The backhoe arrived on Oronoco Street in Old Town at noon, rumbling into position atop a pile of dirt before tearing into the earth.

Soon crews will begin building a 169-unit luxury condominium complex on the 2.5-acre site in northwest Old Town. But the heavy equipment pushing dirt around the property last week was not there to shape the land's future. It was there to uncover the past.

It has been about 75 years since the historic mansion that once stood on the property was removed and shipped brick by brick to New Jersey, where it was restored. Although the house is gone, historians have records that trace in detail the physical evolution of the property long ago named Colross, as well as its previous owners -- merchants, city mayors and, perhaps most eminent among them, Thomson Mason, grandson of George Mason of Gunston Hall.

While that wealth of knowledge might have been enough to satisfy the historical curiosity of planners in other cities, it was not enough for officials in Alexandria, where historical preservation is a priority; the city employs a full-time archaeological staff, which runs the oldest and largest city-funded program of its kind in the nation.

So in March, a major excavation of the site was begun at the behest of the city, which believed the land had enough historical significance to merit a closer look before the complex was erected.

So far, the project's developer, Diamond Properties LLC, has paid a consultant about $100,000 to explore the land for historical artifacts and ensure that burial plots have been removed.

While not much has been recovered in the way of artifacts, historians say the long dig has given them a clearer view of life on Colross. For example, they discovered an underground cistern that served as a water-filtration system, and evidence that slaves, known to have been kept at the property, lived in outbuildings on the land.

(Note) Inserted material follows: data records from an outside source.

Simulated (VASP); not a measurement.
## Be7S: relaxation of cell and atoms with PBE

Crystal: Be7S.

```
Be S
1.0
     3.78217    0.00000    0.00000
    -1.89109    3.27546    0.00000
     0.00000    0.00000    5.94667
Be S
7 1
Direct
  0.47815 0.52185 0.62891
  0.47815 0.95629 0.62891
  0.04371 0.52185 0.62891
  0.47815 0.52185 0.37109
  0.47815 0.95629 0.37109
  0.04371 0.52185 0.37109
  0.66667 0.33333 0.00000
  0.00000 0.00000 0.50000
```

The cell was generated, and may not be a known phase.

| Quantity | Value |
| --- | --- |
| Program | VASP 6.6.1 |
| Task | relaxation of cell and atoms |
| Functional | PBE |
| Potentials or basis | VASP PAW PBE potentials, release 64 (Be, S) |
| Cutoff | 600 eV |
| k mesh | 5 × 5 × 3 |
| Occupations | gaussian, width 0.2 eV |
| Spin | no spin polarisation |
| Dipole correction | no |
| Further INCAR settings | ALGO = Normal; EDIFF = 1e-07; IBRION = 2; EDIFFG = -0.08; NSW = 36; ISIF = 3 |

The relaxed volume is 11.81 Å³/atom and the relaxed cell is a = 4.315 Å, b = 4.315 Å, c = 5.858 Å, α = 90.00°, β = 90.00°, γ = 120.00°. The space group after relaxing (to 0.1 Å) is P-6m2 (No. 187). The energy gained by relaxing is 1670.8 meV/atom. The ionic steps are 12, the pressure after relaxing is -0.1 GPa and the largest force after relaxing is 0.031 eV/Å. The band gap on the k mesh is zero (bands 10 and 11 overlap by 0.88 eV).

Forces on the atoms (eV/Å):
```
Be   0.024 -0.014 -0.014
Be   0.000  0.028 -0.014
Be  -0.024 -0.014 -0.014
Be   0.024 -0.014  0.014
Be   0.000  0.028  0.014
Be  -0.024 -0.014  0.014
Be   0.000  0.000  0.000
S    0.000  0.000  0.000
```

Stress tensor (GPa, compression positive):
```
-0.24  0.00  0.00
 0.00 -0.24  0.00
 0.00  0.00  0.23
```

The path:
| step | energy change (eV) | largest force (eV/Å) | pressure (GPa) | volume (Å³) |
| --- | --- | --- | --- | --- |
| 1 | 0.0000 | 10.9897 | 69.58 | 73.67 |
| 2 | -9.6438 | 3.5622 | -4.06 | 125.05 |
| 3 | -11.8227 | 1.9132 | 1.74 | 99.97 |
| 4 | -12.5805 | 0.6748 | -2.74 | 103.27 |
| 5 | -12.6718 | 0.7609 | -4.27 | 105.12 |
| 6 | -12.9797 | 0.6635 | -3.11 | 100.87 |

The fact-finding mission is more than just a kind gesture on the developer's part, it's a city zoning requirement.

In 1989, city leaders passed an archaeological protection ordinance to safeguard the city's history from ground-disturbing excavations. Alexandria is one of a few cities nationwide to have such legislation, which requires that construction sites of a certain size and in certain parts of the city be examined before building begins.

Sometimes the inspections are brief. Other times they involve months of digging, as is the case at Colross, where the developer hired R. Christopher Goodwin & Associates Inc. of Frederick, a cultural resource management firm, to conduct the archaeological review.

While the ordinance does not stop developers from building new structures, it does prevent a site with historical significance from being overrun by bulldozers before it can be examined for artifacts.

"A lot of developers view [the cost of archaeology] just as something they have to add on" to the project, said Steven J. Shephard, assistant city archaeologist. "It's not that they're happy about the extra expense, but when they build in Old Town, they know it is part of the process."